Here's a specific example: Let's say that Wilma rides her bicycle for 30 minutes at a heart rate of 150. Her resting heart rate is 50, so A = 150 - 50 = 100
Wilma's max heart rate is 200, so B = 200 - 50 = 150. A/B = 100/150 = .67, the relative intensity of her workout. .67 X 30 minutes = 20.1, the overall value of her training session
If you've been following along closely, you'll note what a logical way this is to determine your workout value. The number 'A' is simply a measure of how far you climb above your resting heart rate during a workout, and the number 'B' is an assessment of how far above the resting rate you could go if your workout were truly maximal. That means that dividing A by B automatically calculates the intensity of your workout, or - more specifically - how close you are to working full-tilt during your effort
If A and B are identical, it means that you're at maximal heart rate throughout your session - you're working as hard as you possibly can. On the other hand, if you barely climb above resting heart rate during your training session, A will be a very small number and the workout will have a low value - unless you train for many hours. Multiplying A/B by the number of minutes in your workout simply allows you to reckon the overall impact (value) of the session - and to compare one workout with another. In Wilma's case, for example, 23 minutes of cycling with a heart rate of 180 will have about the same value as 30 minutes at a heart rate of 150 (figure it out!)

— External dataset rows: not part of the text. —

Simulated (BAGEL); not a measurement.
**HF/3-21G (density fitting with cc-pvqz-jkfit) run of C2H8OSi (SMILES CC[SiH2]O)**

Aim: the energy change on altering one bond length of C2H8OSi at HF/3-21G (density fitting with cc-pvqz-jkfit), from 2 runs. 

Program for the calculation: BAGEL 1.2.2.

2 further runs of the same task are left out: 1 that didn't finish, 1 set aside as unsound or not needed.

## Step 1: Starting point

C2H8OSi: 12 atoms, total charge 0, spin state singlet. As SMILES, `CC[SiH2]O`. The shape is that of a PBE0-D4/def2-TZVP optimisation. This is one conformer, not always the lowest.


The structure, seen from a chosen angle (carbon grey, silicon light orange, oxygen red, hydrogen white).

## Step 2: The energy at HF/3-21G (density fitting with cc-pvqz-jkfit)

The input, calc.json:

A new system created by German scientists keeps track of training stress in a different way: their system simply counts the total number of heart beats in a 24-hour period. The thinking is that the quantity of beats indicates the total amount of stress an athlete is experiencing, including both the stress of physical training and stress from other sources. The Germans reckon that, at least with elite athletes, a hard day has more than 105,000 beats (they must be working with athletes with low pulse rates, because that's an average of just 73 beats per minute), a moderate day has around 85,000 beats, and an off day would feature just 72,000 ticks.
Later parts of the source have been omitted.